Competition: Varun’s plea to curb imported energy drinks goes flat

Competition regulators have turned down a request by Varun Beverages, the bottler of Pepsi in Zimbabwe, to restrict imported energy drinks.

Imports of energy drinks have surged by over 7000% since 2019, according to data from Zimstat. Varun, which supplies the Sting energy drink, approached the Competition and Tariff Commission (CTC) in May this year seeking restrictions on such imports. But CTC says there is no threat to local companies.

“The (Varun) request was to ban imports of energy drinks into the country. As alleged, Zimbabwe imports energy drinks from Zambia and South Africa using SADC preferential rates and/or COMESA,” CTC says in its latest quarterly report. “It (CTC) undertook a preliminary inquiry to determine whether the alleged increased importation of energy drinks constitutes an unfair trade practice consistent with the Competition Act that could warrant launching of investigations.”  

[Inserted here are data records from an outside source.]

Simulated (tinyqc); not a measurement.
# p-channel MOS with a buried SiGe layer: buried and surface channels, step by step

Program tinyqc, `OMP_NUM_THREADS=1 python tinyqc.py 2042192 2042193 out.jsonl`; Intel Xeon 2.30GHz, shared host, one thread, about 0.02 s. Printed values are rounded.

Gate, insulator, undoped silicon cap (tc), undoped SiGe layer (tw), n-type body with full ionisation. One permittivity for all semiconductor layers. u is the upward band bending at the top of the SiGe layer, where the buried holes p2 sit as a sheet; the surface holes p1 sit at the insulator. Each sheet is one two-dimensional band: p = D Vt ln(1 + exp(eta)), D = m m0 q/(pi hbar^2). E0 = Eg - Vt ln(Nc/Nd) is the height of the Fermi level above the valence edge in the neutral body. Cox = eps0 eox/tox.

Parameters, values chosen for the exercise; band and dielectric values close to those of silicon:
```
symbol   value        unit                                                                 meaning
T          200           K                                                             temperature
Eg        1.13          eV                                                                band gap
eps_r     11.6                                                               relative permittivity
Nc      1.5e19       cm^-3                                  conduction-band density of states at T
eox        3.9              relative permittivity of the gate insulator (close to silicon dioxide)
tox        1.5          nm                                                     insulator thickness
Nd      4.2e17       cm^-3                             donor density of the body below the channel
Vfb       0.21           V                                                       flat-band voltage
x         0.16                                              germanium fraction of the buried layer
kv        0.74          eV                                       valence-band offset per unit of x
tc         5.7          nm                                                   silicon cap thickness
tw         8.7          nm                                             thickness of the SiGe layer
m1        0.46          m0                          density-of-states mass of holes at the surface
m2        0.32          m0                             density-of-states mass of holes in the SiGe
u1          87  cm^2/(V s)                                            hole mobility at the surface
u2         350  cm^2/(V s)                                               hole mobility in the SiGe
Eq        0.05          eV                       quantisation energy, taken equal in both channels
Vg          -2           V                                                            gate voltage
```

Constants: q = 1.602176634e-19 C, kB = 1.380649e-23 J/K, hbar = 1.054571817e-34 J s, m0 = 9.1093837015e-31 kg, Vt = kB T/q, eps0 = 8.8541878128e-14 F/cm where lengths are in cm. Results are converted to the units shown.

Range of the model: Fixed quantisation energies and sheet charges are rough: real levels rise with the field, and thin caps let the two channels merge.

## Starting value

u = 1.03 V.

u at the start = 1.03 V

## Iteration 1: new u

Zambia’s Big Tree Beverages, part of the Trade Kings group, has increased supplies of its Mojo and Wild Cat energy drinks brands into Zimbabwe. The company is targeting the same market segment that Varun’s Sting is addressing.  

Zimstats trade figures show that Zimbabwe’s imports of energy drinks rose from 416 528 to 29 869 862 units between 2019 and 2022. In response, in the 2022 budget, Finance Minister Mthuli Ncube imposed a tax of 5 US cents for every litre of energy drink imported into the country.

According to CTC, “traditional trade defence tools” such as import prohibitions, quotas, and tariff hikes violate trade agreements under SADC and COMESA.

“Assessment of the facts established that there was no possibility of dumping or subsidization as the imported product prices are higher than the local prices. It therefore follows that anti-dumping duties and countervailing measures cannot be applied in the case under consideration.”

There was no evidence “to prove injury to the local industry”, CTC concluded.

Varun is a major competitor of Delta, which has previously suggested that the Pepsi bottler got an unfair advantage from tax holidays and access to foreign currency via the RBZ auction.